Our Research

Turning Pieces Into Performance

Nebius' R&D lead outlines how the company’s research connects the dots in the agentic era.

By Alexander Golubev

2026-05-10

8 mins to read

AI agents are rewriting the interface between humans and computers. Browser-navigating assistants click, scroll, and complete tasks. Software engineering agents write and fix code in an autonomous manner. Deep research tools compress hundreds of pages into structured insights. The frontier of AI has rapidly shifted from static text generation to dynamic execution.

This is a thrilling time for researchers. And of course, it comes with a new class of problems.

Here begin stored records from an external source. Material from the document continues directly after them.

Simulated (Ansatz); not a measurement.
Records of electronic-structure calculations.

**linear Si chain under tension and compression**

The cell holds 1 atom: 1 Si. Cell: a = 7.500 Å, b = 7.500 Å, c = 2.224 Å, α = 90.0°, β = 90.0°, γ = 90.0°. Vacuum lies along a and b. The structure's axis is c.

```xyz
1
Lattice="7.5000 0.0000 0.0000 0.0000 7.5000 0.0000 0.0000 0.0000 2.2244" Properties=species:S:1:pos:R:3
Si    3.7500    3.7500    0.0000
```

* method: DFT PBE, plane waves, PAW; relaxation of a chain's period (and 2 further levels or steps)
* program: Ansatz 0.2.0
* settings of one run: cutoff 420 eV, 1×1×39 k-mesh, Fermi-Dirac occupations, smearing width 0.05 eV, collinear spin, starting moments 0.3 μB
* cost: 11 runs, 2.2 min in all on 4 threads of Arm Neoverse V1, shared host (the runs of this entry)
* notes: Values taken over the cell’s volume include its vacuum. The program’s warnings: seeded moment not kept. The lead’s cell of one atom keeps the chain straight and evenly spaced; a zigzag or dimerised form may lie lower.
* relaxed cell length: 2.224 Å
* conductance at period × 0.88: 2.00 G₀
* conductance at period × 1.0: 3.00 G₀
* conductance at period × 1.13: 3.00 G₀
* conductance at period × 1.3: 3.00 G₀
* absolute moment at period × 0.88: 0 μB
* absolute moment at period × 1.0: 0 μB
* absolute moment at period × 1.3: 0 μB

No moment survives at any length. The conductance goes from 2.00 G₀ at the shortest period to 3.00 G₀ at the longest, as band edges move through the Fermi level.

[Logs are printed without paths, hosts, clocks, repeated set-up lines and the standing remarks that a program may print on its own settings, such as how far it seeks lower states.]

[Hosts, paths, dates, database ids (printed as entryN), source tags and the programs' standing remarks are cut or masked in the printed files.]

Under the hood, an AI agent is no longer just a single neural network. Typically, at its core sits a large language model wrapped in scaffolding — prompts, tools, memory and rules that define how the model acts inside real environments, from Docker containers to laptops. Building better agents goes beyond model quality. It’s a full-stack engineering and research challenge.

Deployed agents routinely consume millions of tokens for complex tasks as they navigate, observe feedback, and correct errors. To make agents faster, smarter, and more reliable, researchers are tackling the problem across several interconnected fronts: collecting environments at scale, reliable evaluation, post-training for agentic behavior, inference-time scaling, and system optimization. At Nebius, R&D focuses on this exact intersection.

Agents, Ranked: Nebius SWE-rebench leaderboard tracks models across key metrics

SWE-rebench

Environments are the foundation. You cannot train or evaluate a capable agent without a world it can act in. For an AI, an environment isn’t merely a sandbox, it also must include robust, automated verification for task completion. Static benchmarks break quickly: they get contaminated and fail to reflect real-world complexity. In our SWE-rebench work, we addressed this with an automated pipeline for repository scraping, environment setup, and quality filtering.

This produced around 20,000 verifiable Python environments and allowed us to build a decontaminated benchmark that updates monthly with fresh tasks. With our recent SWE-rebench V2, accepted to ICML 2026, we scaled this to 32,000+ environments across 20 programming languages, moving toward a language-agnostic evaluation layer.

With scalable, verifiable environments in place, we can approach post-training. Reinforcement learning is promising for teaching agents to navigate long horizons, but it introduces severe complexities. In our paper Training Long-Context, Multi-Turn Software Engineering Agents with Reinforcement Learning, we built an end-to-end RL pipeline using tasks directly from SWE-rebench. This work highlighted the difficulty of multi-turn RL in a sparse-reward setting, serving as an initial step toward understanding how models can gracefully learn from extended, interactive workflows without reliance on teacher models.

A persistent hurdle in this kind of agentic RL is credit assignment. When an agent generates thousands of tokens to satisfy multiple constraints, giving it a single reward score is often too coarse. We addressed this fragility in our research on Blockwise Advantage Estimation for Multi-Objective RL with Verifiable Rewards. While we tested this on math reasoning tasks, the core finding is highly relevant to agents: distributing rewards across token segments tied to different objectives produces a clearer learning signal.

Resolve rate metrics. Even though the complexity may vary from month to month, the overall trend suggests rapid improvement in agentic capabilities.

System Optimization

Of course, training isn’t the only lever. We can also scale compute at inference time. Search algorithms allow agents to simulate different paths before acting. In Guided Search Strategies in Non-Serializable Environments, we introduced a separate verifier that predicts state-action values, guiding the agent toward higher-quality trajectories. This allows us to intelligently guide the model toward better solutions, an approach that proves effective in both process and outcome-based regimes.

Finally, the practical utility of all these advancements hinges on systems optimization. When agents spend millions of tokens per run, inference speed quickly becomes the ultimate bottleneck. Here, techniques like speculative decoding become essential for accelerating token generation. Our ICML 2026 paper LK Losses: Direct Acceptance Rate Optimization for Speculative Decoding, asks a foundational question: what is the best objective to maximize the acceptance rate directly? By introducing modifications to loss functions, we optimize directly for acceptance and can create more efficient draft models that visibly speed up the entire pipeline.

Framing this way, agent research becomes a coherent narrative rather than a set of scattered problems. Better automated environments lead to more rigorous evaluation. Reliable evaluation unlocks better multi-turn RL. Precise reward attribution improves training. Smarter test-time search boosts final performance. Inference optimization makes the whole loop practically deployable. AI agents hold huge potential, and at Nebius, we’re doing research across the entire stack.